Joseph Beuys, Untitled, 1960.
Drawing is a central yet often overlooked component of Beuys’s process-oriented and performative practice conflating art and life. From his early practice in the 1940s when drawing served as his primary means of experimentation, Beuys developed an iconography mining folklore and mythology to depict female figures and animals. Creating several thousand drawings in his lifetime, the artist plumbed the relationship between humankind, nature and the spiritual realm through the framework of embodiment. With symbolic references ranging from alchemy to anthropology, his bodily depictions reflect his ongoing interest in the interplay between cold and warmth, fluidity and solidity, ephemerality and permanence—thematic concerns echoed throughout his sculpture and performance.
Joseph Beuys, Bleifrau (Lead Woman), 1949.

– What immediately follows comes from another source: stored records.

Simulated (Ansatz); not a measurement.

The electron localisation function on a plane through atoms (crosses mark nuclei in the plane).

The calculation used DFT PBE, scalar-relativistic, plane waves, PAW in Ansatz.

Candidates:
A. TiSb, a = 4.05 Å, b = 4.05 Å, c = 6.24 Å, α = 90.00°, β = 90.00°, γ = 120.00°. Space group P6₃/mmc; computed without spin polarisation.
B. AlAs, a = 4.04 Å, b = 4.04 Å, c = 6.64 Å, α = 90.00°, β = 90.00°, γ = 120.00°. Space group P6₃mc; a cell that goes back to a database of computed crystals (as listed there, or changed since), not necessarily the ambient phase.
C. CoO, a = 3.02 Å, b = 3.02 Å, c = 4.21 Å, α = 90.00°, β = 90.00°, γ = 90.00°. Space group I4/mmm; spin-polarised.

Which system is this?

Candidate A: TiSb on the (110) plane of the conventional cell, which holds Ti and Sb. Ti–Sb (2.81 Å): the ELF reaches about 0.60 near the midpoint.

Joseph Beuys: Fine-limbed reflects the evolution of his drawing from his use of traditional media including pencil and watercolor to his incorporation of found materials such as baking sheets and beeswax. Beuys imbues his Untitled (1960) with animalistic vitality through his use of hare’s blood, evoking both connotations of corporeal trauma and regeneration through art-making. The pools of watercolor seeping across Rosen (Roses) (1957) exude the primordial chaos epitomized in Frau/Tierschädel (Woman/Animal Skull) (1956-57), which—fixed as a centerpiece above the mantel—explores the metamorphosis of the protean body.
Joseph Beuys, Frau/Tierschädel (Woman/Animal Skull), 1956-57.
Joseph Beuys: Fine-limbed is on view at Palazzo Cini through October 2, 2022.